Tuesday, April 12, 2005

MoMA: Two Art Works

We stopped by yesterday to see the newly renovated MOMA, Bush. That’s the Museum of Modern Art. I guess you must have been there. But have you been since the remodel job? It’s a fantastic improvement over the old one, well worth the long wait. It feels much more spacious, airy, and there’s a great deal more breathing space for the collection. Ellie spotted the architect during our visit there, deep in conversation with what seemed to be an interviewer. He certainly did a great job.

The collection has incredible depth, as I'm sure you know. It seems never-ending. We were there for six hours, and skimmed through a lot of it. Despite the grandeur of it all—the Van Goghs, the Gaugins, the Picassos, the Matisses!—I myself came away with two seemingly rather modest pieces in my mind. Both were in the current exhibit of the UBS corporate collection, on the top floor. The first was by the British artist, Richard Long, who’s known for working with the natural environment: the image was a circular trail of footprints, made on paper after stepping in the mud and silt of the River Avon. A very primitive instinct, to leave one’s mark; also a kind of drumbeat in its rhythmic pattern, evoking a kind of ritual dance; and the material, earth, clay, is the most primordial of all--and the earliest used by our species. A sense of the human being springing from the earth, and reconnecting with it in the most simple and basic of ways. Very personal, too—these would have been Long’s own feet—and an assertion of his presence at a particular place and a particular moment in time. It reached me in the most immediate and intimate kind of way.

The second piece was a painting by the American artist, Vija Celmins. A deep, deep, deep blue background (it could even have been black) and, set against it, hundreds of tiny white dots, stars scattered on its surface. It’s a quite small painting, but it manages to evoke in one small area the vastness and the unimaginable depth of the universe. You could just stand there for hours in front of it and get lost in its totally imaginary spaces. The mind travels with the eye, making its long journey from dot to dot, from star to star, in an act of mesmerizing contemplation. A breathtaking visual experience.

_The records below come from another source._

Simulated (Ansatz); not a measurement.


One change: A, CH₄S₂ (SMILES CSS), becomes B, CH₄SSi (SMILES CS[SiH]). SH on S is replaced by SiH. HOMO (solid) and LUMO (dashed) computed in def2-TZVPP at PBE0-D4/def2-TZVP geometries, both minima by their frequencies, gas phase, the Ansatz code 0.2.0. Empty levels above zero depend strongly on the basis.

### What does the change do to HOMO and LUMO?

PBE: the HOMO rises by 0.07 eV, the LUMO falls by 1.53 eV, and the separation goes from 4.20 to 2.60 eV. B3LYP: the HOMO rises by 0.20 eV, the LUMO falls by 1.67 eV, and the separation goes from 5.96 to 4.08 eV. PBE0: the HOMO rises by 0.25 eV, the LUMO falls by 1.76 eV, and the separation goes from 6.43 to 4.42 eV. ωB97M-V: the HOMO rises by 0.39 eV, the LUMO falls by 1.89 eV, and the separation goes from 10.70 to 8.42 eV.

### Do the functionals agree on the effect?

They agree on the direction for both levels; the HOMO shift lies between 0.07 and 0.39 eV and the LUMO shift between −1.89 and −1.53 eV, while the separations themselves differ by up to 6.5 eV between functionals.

So there you have it, Bush—the intimate and the infinite in two small works of art. Both spoke to that part of me that is devoted to the practice of meditation: the Richard Long suggests a grounding, meditative walk, the careful, inch by inch placement of the foot, heel to toe, heel to toe, with an accompanying sense of total presence. Very physical. The Vija Celmins takes me to the opposite pole, the furtherst point imaginable in the universe, the absolute, a kind of emptiness—but an emptiness filled, as it were, with infinite and infinitely silent presence. You have to be right there.

That, in itself, was enough for one day. Jet lag caught up with us by evening, and we headed back to the hotel for another early night.